Experiencing consistent feedback from webinars, workshops and round tables throughout the year, I’m clear that 2013 will go down as the one when ownership for service issues via social channels moved from Marketing to Customer Service/joint ownership. At least here in the UK.
From informal polling, at least 60 percent of audiences kept saying they were now operationally involved and in the driver’s seat. That said, the topic remains new and quite unnerving for many. Particularly for those not personally active on social channels.
What does this suggest for 2014? I would guess that given increased stories of consumer activism and clear signs of general growth, social customer service will keep moving up the priority list. For some, it will no doubt become an urgency.
Also keep an eye out for the first early examples of engagement hubs in which marketing, sales and service agendas are operationally unified and underpinned with smart customer analytics.
My other focus for the year has been the P&Q Challenge. This is an industry wide effort to fast track an improved return on the way contact centres undertake their performance and quality activities. It’s a crowd sourcing approach and everyone involved has contributed to the pot.
As a result, the ‘Strategic Quality Framework’ was born and around forty companies are now involved in pioneering work getting it implemented in their own organisations. It’s a six month programme.
Two things stand out from me. First is the obvious benefit of having time out from the operational environment. This has been a unanimous opinion. It seems reflecting, planning and testing ideas with others is something the industry needs to find more excuses for in times of rapid change.
Secondly, everyone’s next generation version of quality management has put much greater focus on the voices of both customer and advisor. In other words, we are finally building an outside-in view of how we perform.
Taken together, I see 2014 as a period of sustained creativity for our industry.
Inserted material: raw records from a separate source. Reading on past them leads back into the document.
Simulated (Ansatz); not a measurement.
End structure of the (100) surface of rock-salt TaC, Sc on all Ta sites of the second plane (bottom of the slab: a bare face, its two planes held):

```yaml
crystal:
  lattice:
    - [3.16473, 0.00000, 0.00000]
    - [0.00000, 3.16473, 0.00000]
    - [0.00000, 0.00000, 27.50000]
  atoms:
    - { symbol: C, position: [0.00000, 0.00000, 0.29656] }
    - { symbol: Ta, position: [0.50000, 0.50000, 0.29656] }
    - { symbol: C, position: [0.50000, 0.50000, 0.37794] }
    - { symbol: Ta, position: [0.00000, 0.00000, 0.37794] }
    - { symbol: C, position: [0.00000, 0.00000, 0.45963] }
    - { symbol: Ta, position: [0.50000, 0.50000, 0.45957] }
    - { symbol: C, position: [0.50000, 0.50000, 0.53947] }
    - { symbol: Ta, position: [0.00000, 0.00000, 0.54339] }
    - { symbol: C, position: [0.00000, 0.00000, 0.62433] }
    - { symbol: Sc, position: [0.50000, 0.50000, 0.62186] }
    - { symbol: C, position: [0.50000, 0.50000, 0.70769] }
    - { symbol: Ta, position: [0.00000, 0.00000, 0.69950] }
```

Neil Davey, Editor, MYCustomer
As a community comprising a combination of customer-focused professionals, representatives of industry bodies and vendors, the MyCustomer.com audience reflects the myriad challenges and opportunities that these stakeholders are experiencing. Therefore there is often little unanimity when it comes to identifying a single biggest industry trend.
However, in this case, there appears to be close to a consensus this year that the ability to track interactions with customers across multiple channels has really come to the fore over the past 12 months. So the ‘multi-channel contact centre’ is high on the agenda of most of those I’ve been speaking with.
There are a number of sub-trends related to this that are helping to generate momentum for the multichannel contact centre.
For instance, soaring interest in social media customer support and an acknowledgement that while these are important channels to cater for, social platforms often can’t resolve customer queries in isolation. If social media is bolted into a traditional contact centre, organised according to channel lines, then brands will be unable to offer a frictionless resolution.
Elsewhere, while ‘omni-channel’ started 2013 as a rather unsavoury buzzword, it’s now accepted business lexicon to describe the behaviour of the modern channel agnostic customer. Again, it’s a trend that underlines the importance of the multichannel customer.
If our customers are comfortable with multiple channels and will use whichever is most convenient to them, at a particular time, in a particular environment, rather than relying on a fixed favourite, then your business must be prepared to be similarly flexible. Different channels have different strengths and weaknesses, and a different channel may be more appropriate to the customer for a different part of the support journey.
Nonetheless, research by Kcom and the CCA indicates that despite these conversation points being top of mind in 2013, there is still a widespread inability to actually track customer interactions across multiple channels, with nearly three-quarters unable to do so. That number actually seems quite low to me, I’d have expected it to be even higher.
I fully expect these conversations to continue into 2014 but that we’ll also start to see the usual business cycle ramp up:
- The industry has acknowledged a business need
- In 2014 the vendors will start some aggressive moves so there will be a number of acquisitions from the big guys as they position themselves to capitalise on this field
- Then we’ll witness a lot of vendor marketing about the multichannel contact centre and some attempts to educate the market (always with the solution being that you should invest in technology of course)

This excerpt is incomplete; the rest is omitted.